CONCEPT

Progressive delivery per database¶

Definition¶

Progressive delivery per database is the fleet-rollout discipline for a database-as-a-service vendor where configuration and binary changes ship one customer database at a time, gated by feature flags, with dev- branch environments catching changes before production- branch environments by a minimum soak period (at PlanetScale, one week).

Max Englander's canonical framing ():

"Data plane changes are shipped gradually to progressively critical environments. Database cluster config and binary changes are shipped database by database using feature flags. Release channels allow us to ship changes to dev branches first, and to wait a week or more before shipping those same changes to production branches. Minimizes the impact of our own mistakes on our customers."

Distinguishing property: per-tenant-cell granularity¶

Generic progressive-delivery primitives — canary deployment, blue-green, percentage-rollout, cohort-split — operate at the traffic altitude: a percentage of requests land on the new version. For a multi-tenant database-as-a-service vendor, the useful granularity is different:

Traffic-percentage doesn't map: each customer's traffic goes to their cluster, not a pooled fleet. A 1% cohort-rollout means "1% of customers, all of their traffic" — which is a much scarier blast radius than "1% of one customer's traffic".
Per-tenant-cell granularity ("one customer database at a time") is what bounds blast radius at the natural isolation boundary of the product. Englander's consequence: "A bug in Vitess or the PlanetScale Kubernetes operator rarely impacts more than 1-2 customers."

The per-tenant-cell granularity only works because the product is physically partitioned per tenant — each customer has their own cluster, their own VMs, their own storage. On a multi-tenant shared-cluster product (e.g. a Kubernetes control plane, a shared SaaS DB), the progressive-delivery shape is different — there's no per-tenant-cell to roll.

Three orthogonal rollout dimensions¶

Englander's framing names three compositional rollout dimensions:

1. Per-environment critically ladder¶

"shipped gradually to progressively critical environments". Canonical ladder on a DBaaS: internal dogfooding → development environments → staging → free- tier production → paid-tier production → enterprise-tier production. Each step widens the blast radius of a bad change; advancing requires signal from the previous step.

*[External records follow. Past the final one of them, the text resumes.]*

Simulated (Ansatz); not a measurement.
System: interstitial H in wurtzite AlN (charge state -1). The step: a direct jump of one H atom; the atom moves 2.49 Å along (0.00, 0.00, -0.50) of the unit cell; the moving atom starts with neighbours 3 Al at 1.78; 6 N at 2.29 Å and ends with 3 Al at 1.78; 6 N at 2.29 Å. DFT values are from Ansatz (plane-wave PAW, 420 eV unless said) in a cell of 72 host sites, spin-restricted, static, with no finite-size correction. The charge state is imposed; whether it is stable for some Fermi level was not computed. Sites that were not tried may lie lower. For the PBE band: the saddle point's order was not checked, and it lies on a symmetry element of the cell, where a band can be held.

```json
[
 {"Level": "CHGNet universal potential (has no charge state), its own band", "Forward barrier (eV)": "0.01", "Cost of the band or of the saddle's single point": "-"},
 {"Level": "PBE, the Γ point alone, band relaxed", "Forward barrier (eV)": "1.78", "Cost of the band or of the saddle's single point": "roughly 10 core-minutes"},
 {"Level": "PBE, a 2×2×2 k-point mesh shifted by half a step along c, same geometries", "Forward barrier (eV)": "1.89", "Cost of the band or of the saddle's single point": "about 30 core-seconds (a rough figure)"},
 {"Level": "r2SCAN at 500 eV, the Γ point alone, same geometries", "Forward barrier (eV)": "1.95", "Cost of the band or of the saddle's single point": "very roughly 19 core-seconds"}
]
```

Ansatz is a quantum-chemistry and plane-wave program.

2. Per-database feature-flag gate¶

"Database cluster config and binary changes are shipped database by database using feature flags". Each change is gated by a feature flag; enabling a flag on one database is the atomic unit of rollout. Rollback = flip the flag off. Enables:

Surgical disable when telemetry surfaces a problem affecting a specific database
Bug-repro on demand by enabling a flag on a consenting customer
Gradual rollout by flipping the flag on more databases over time

3. Release channels with soak periods¶

"Release channels allow us to ship changes to dev branches first, and to wait a week or more before shipping those same changes to production branches". Dev-branch is the soak environment — changes arrive there first, bake for a week-or-more, and only propagate to production- branch if no regressions surface in that window. The week-or-more soak is a calendar-time lower bound independent of the per-database rollout pace.

Blast-radius calculus¶

The composition of the three dimensions gives:

worst-case blast radius =
    (change shipped to dev branches only) : 0 production impact
    (change shipped to production, one DB at a time) : 1 customer at a time until rollback
    (after a full week of soak) : whatever regressions exist are well-mapped

Englander's load-bearing claim: "rarely impacts more than 1-2 customers". The 1-2 customers are the ones whose flag flipped just before the telemetry surfaced the regression; after that, the flag is rolled back and no further customers see the change.

Distinguished from adjacent patterns¶

vs patterns/cohort-percentage-rollout. Cohort percentage rolls to a random percentage of traffic; per-database progressive delivery rolls to one tenant cell at a time. Complementary at different altitudes — PlanetScale could combine the two (roll to 1% of databases selected deterministically, roll those to 100% of traffic on those databases).
vs patterns/staged-rollout. Staged rollout is the generalisation; per-database is the DBaaS-specific specialisation — the stages are databases rather than regions or datacenters or percentages.
vs patterns/gradual-rollout-layered-by-stack-depth. That pattern rolls by depth in the software stack (kernel → userspace → framework → application); per-database rolls by tenant breadth (DB 1 → DB 2 → ... → all DBs). Orthogonal dimensions.

Substrate requirements¶

Per-database progressive delivery requires:

Per-tenant physical isolation. Without it, there is no "per-database" unit to roll.
Feature-flag system with per-tenant granularity. The flag evaluation context must include the database identity; the flag store must scale to (flags × DBs).
Telemetry disaggregated to per-database granularity. Canary metrics must attribute regressions to the set of databases currently flipped; fleet-aggregated metrics hide a 1-customer regression in the noise.
Automated rollback. Manual rollback doesn't scale to fleet sizes; flags must flip back automatically on regression detection.

Seen in¶

**** — canonical verbatim framing as the third of three reliability processes (alongside concepts/always-be-failing-over and synchronous replication). 1-2-customers blast-radius datum sourced from this post.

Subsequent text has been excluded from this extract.